Examples & Illustrations #
The Spherical Clay #
- When we mold clay into a sphere, we don’t unite “sphericalness” and “clay” as if they were two things
- The spherical shape is the actuality of the clay’s potential to be spherical
- When we reshape it into a cube, the clay changes (substantially), not the shape
- No intermediate substance or agent holds shape and clay together
The Word “Cat” #
- The letters C, A, T can be seen as quantitative parts of “cat”
- The word “act” uses the same three letters but in different order
- This shows a different sense of whole and part than mere quantity
- The order is analogous to form; the letters are analogous to matter
The Geometrical Sphere vs. Material Sphere #
- A geometrical sphere: no reference to sensible matter, motion, or physical properties
- A rubber sphere bounces; a glass sphere shatters; a metal sphere pierces
- But none of these properties apply to the geometrical sphere
- The geometrical sphere exists in imaginable matter (three-dimensional extension), not sensible matter
Condition as Genus #
- When a person goes from young to old, we say “his condition has changed” (using the genus word)

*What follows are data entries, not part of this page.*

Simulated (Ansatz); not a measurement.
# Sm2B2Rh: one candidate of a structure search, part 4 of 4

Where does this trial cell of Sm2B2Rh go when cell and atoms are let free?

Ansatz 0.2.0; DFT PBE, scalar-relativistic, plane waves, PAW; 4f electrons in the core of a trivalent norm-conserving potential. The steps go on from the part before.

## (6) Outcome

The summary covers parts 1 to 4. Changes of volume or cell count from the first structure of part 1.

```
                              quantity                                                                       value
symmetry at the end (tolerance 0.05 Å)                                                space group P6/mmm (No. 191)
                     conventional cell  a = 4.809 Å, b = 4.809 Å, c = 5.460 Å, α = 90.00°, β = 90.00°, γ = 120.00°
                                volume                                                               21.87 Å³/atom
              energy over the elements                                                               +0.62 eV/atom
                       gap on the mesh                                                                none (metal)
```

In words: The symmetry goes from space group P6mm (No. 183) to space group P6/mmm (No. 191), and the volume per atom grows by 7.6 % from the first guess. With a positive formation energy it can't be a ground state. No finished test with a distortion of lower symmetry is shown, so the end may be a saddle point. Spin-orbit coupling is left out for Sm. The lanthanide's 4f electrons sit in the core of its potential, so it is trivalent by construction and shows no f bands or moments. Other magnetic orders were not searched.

- But it is the person who changes from one state to another, not the condition itself
- This shows our natural tendency to fall back on earlier, more familiar meanings of words
Health and Sickness #
- When someone becomes healthy after illness, we say “his condition improved”
- In reality, it is the body (or person) that undergoes the change
- We use the genus word “condition” instead of naming matter directly
Questions Addressed #
What Unites Matter and Form? #
- False Answer: A third thing (glue, nails, rope, or some metaphysical “binding agent”)
- True Answer: Nothing extrinsic; they are immediately one because form is the actuality of matter’s potentiality. One is the act of the other’s ability.
Why is a Definition One Thing? #
- Example: “Two-footed animal”—why is this one definition, not two?
- Answer: The difference (two-footed) actualizes the genus (animal). The form (two-footedness) determines the matter (animality). They achieve immediate unity.
How is the Soul Related to the Body? #
- Error: Seeking a third thing to bind soul and body together
- Truth: The soul is the form of the body. The body is alive through having the soul. The union is immediate.
What is the Difference Between Sensible and Intelligible Matter? #
- Sensible matter: Physical stuff subject to change (bronze, clay, flesh)
- Intelligible matter: Extension or dimensions as considered in mathematics (no reference to motion or sensible properties)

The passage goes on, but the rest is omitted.